With Jet Electro, Craig Daniel combined two common childhood dreams -- becoming a rock star and a superhero.
Daniel is not a child but a Fowler man who has played music since he was 10. He's played in a number of bands since the mid-70s, including Cyrus, THC, The Playtonics and most recently, Poplord, a local band he's still a part of.
But Jet Electro is something different. It's a concept album in which Daniel assumes the role of Jet Electro, a 17-year-old who becomes trapped in time when a lightning bolt hits his house as he's in his bedroom playing his electric guitar. The only way to free himself is to write a hit song -- "the one that will always be played somewhere on Earth."

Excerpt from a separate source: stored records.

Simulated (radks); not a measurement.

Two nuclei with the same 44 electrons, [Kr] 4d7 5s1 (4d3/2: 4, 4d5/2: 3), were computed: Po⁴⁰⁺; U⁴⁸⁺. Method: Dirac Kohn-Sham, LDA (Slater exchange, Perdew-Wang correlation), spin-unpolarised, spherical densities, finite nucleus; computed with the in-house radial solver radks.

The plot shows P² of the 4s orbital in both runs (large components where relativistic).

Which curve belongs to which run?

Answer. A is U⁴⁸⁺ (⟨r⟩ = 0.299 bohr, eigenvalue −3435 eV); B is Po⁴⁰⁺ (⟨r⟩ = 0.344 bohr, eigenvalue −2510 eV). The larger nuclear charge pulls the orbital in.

Comic book undertones aside, the music fits best into the "power pop" category, with an obvious '60s/'70s influence and Daniel's knack for catchy songwriting.
We talked to Daniel to find out more about Jet Electro, his musical upbringing and more.
Let's start with the mythology: Jet Electro is a band? A person? A fictional character? Jet Electro is a dozen local players performing one writer's songs. I wrote and sang the tunes and got a talented variety of extras to realize the music. The Jet Electro album is my life story. It came out great.
Where did the idea for Jet Electro come from? Jet Electro is a comic book/daydream. The name came from a "Leave it to Beaver" episode. I didn't want a "Craig Daniel" album. Being someone other than yourself is very liberating. Jet Electro can compose without any constraint.
How does writing a conceptual album like this differ from writing a straight-ahead rock album? It was very easy to write the music and very difficult to write the lyrics. It took more soul searching than one likes to do. I wrote the album in about a month in my bedroom on an acoustic guitar.
OK, now a little about you: How did you get started playing music? When I was 10 my dad showed me three chords on his Martin guitar. The kid across the street had a drum set and a JC Penney cassette recorder. Very little has changed. I play and record music.
Who are your greatest musical influences? My dad, Johnny Cash, Black Sabbath and Todd Rundgren ... in that order.
What kind of response have you gotten to Jet Electro so far? The album has received great reviews in the U.S. and Europe and has received a lot of airplay, and even has a song in a short film. It's pretty stunning.
Where can people find the Jet Electro album? There's a terrific video on YouTube. The music can be purchased on iTunes, but I suggest purchasing at CD Baby so you get a hard copy with all the artwork. Plus I have 200 copies under my bed.
Where can people see you playing live soon? I'll be playing with Poplord at the Rogue Festival in March, doing a Bee Gees tribute at Audie's Olympic. Otherwise I have started recording four new songs for the next Jet Electro album. I am releasing the 'Fowl Tone Sampler' (a concept CD) this summer, and finishing an album with the Playtonics from San Francisco.